In summary, all the above-mentioned proposals require the manipulation of very small parts with insulating houses moulded to very close tolerances while only a very small contact area is achieved. In view of the axial movement of the slot wall or edge transversely of the wire, there remains a risk of severing the wire if the tolerances are not met both in the parts and in the assembly tooling.

U.S. Pat. No. 4,026,013 describes another proposal which attempts to effect multiple connections to a magnet wire axially of its length by pressing the wire between the wall of a housing and a serrated wire engaging surface of a contact. However, the contact force is provided by deformation of the contact from a generally parallelogram configuration to a rectangular configuration during insertion of the contact into the housing by engagement of a leading corner of the contact with an end wall of the housing. This has not proved entirely satisfactory with the small gauge magnet wires in view of the relative movement and substantial forces are transmitted to the insulating housing which may cause damage thereto.

An object of the invention is to provide a connector for terminating small gauge magnet wire which connector is economical to manufacture and assemble by conventional mass production techniques, and which makes multiple connections with the wire along its length without risk of breaking the wire.

According to the invention, there is provided an electrical connector for terminating small guage magnet wire comprising a resilient, tubular socket having entry and exit ends, a wall portion of the socket defining an internal wire engaging surface provided with a series of serrations and a contact portion extending from the socket; a plug member having a wire supporting surface receivable in the socket in an interference fit with the wire engaging surface and a head of increased width on a leading end whereby insertion of the plug through the entry end along the socket expands the socket so that the wire engaging surface is maintained spaced from a wire supported on the wire supporting surface of the plug until the surfaces are opposite, when exit of the head of the plug from the exit end permits the socket to resile to bring the serrations on the wire engaging surface into engagement with the wire to penetrate the insulation and effect multiple connections thereto.

Thus there is no significant shift of the serrated wire engaging surface along the wire at any stage of engagement avoiding any risk of breaking the extremely fragile wire.

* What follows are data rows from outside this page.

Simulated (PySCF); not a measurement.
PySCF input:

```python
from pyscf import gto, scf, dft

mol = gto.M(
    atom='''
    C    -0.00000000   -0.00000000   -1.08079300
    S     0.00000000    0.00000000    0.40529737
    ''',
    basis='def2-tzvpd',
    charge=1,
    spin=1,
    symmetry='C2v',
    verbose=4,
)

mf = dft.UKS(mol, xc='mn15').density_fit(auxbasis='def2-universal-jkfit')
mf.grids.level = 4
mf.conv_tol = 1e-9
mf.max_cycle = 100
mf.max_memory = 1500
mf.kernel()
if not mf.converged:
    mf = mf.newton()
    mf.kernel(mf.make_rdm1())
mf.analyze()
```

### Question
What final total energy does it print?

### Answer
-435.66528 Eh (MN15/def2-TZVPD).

Preferably, the socket is of varying width, the socket portion defining the wire engaging surface being located adjacent the entry end and freely receiving the head of the plug.

Conveniently, the socket is of frustoconical shape tapering as it extends away from the entry end and the contact portion has a root end struck out from the socket adjacent the exit end providing clearance for the exit of the head portion of the plug. This frees the exit end of the socket to resile behind the head of the plug.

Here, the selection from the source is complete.